Prepare Your Pipeline

Prepare Your Pipeline#

Once the data has been prepared, the easiest way to run UNIQUE is through the Pipeline object. Pipeline allows you to run the uncertainty quantification benchmark in an end-to-end fashion.

In order to tell UNIQUE which inputs to use and which UQ methods to evaluate, you need to prepare a configuration file. This is a yaml file which contains all the specifications needed to retrieve and run the UNIQUE pipeline.

Available Configuration Arguments#

The Pipeline configuration options can be either provided through a yaml file - and then loaded using from_config() - or directly to the Pipeline object at initialization.

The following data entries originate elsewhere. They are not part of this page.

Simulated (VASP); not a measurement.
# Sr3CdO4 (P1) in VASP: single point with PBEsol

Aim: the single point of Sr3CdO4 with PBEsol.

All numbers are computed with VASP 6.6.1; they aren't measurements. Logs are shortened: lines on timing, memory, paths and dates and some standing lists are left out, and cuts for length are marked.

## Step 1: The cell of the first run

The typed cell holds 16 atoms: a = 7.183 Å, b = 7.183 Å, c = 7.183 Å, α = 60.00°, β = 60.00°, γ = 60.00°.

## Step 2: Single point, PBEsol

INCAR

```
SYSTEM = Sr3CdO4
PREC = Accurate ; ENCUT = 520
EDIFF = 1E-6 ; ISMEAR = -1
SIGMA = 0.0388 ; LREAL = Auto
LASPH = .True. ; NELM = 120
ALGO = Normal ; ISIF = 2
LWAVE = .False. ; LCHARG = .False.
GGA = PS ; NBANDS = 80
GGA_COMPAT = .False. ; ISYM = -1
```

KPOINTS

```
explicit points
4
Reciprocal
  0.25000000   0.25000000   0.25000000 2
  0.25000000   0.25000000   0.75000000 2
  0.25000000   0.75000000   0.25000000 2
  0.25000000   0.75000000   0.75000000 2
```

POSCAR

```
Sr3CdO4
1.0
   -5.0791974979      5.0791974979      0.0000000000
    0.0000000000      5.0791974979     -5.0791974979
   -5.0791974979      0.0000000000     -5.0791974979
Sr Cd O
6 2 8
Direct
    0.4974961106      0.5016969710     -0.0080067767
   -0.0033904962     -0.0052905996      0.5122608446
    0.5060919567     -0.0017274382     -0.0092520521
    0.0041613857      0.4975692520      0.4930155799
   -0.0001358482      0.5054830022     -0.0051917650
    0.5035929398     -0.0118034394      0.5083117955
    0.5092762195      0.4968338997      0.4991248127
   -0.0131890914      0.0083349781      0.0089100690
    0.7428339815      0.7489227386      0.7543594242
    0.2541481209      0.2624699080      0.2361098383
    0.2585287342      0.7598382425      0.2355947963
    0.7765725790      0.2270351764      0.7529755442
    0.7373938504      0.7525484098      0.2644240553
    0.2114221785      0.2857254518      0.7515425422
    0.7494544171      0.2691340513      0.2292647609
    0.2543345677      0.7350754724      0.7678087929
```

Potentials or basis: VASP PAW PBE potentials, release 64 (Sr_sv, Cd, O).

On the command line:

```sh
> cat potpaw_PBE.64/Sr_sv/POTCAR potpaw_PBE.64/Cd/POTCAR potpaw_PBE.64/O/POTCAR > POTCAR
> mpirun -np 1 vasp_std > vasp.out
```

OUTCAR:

Full list of available `Pipeline` configuration arguments.#
Argument Name	Type	Description	Additional Information
`data_path`	`str`	Full path to the prepared input dataset. Supported formats: `csv`, `json`, `pkl`.	Check out Prepare Your Data for more details.
`output_path`	`str`	Full path to the output directory where to save `UNIQUE`’s outputs (figures, tables, models, etc.).	Check out Usage and the Examples for more details.
`id_column_name`	`str`	Name of the column containing the unique data IDs. Use `"index"` if there are no such identifiers or column in your dataset.	Check out Prepare Your Data for more details.
`labels_column_name`	`str`	Name of the column containing the target labels/values used to train your predictive model.
`predictions_column_name`	`str`	Name of the column containing the point-wise, final predictions from your predictive model.
`which_set_column_name`	`str`	Name of the column containing the specification of which subset the datapoint belongs to. Subsets must either be: `"TRAIN"`, `"TEST"`, `"CALIBRATION"`.	Check out Prepare Your Data for more details.
`model_name`	`str`	Name of your predictive model. Only used for logging purposes.
`problem_type`	`str`	Predictive task of the model. Must be either: `"classification"`, `"regression"`.
`mode`	`str`	Modality by which to sum variances and distance-based UQ methods to compute `SumOfVariances`. Allowed modalities: `"compact"`, `"full"`, `"extended"`.	Check out `AnalyticsMode` for more details.
`inputs_list`	`list[UniqueInputType]` or `list[dict[str, Any]]`	List of pre-initialized `UniqueInputType` (if configuring `Pipeline` directly) or a list of the `UniqueInputType` names and their corresponding arguments as dictionaries (if configuring `Pipeline` via a `yaml` file).	Check out Input Types Specification for more details on `UniqueInputType` and Configuration Template for more details on how to populate the inputs list in the `yaml` file.
`error_models_list`	`list[UniqueErrorModel]` or `list[dict[str, Any]]`	List of pre-initialized `UniqueErrorModel` (if configuring `Pipeline` directly) or a list of all the `UniqueErrorModel` names and their corresponding arguments as dictionaries (if configuring `Pipeline` via a `yaml` file).	Check out Error Models and Available Inputs & UQ Methods for more details on available error models.
`individual_plots`	`bool`	Whether to plot each computed UQ method’s evaluation plots. Note: the plots of the overall best UQ methods are always saved (displaying to screen depends on `display_outputs`).
`summary_plots`	`bool`	Whether to plot the summary plots with all UQ methods. Note: the summary plots are always saved (displaying to screen depends on `display_outputs`).
`save_plots`	`bool`	Whether to save the individual plots (if enabled via `individual_plots`).
`evaluate_test_only`	`bool`	Whether to evaluate the UQ methods against the `"TEST"` set only. If “False”, evaluation will be carried out for the `"TRAIN"` and `"CALIBRATION"` subsets as well.	Check out Input Data Preparation for more details.
`display_outputs`	`bool`	Whether to display the enabled plots and output tables to screen. Only works if running `UNIQUE` in a JupyterNotebook cell.
`n_bootstrap`	`int`	Number of bootstrapping samples to use. Default is 500 (even if `n_bootstrap` is not specified explicitly). Note: bootstrapping for selecting the overall best UQ methods is always run (unless the `Pipeline._bootstrap` is set to `False`).
`verbose`	`bool`	Whether to enable “DEBUG”-level logging verbosity. “INFO”-level messages are always printed to `stdout`.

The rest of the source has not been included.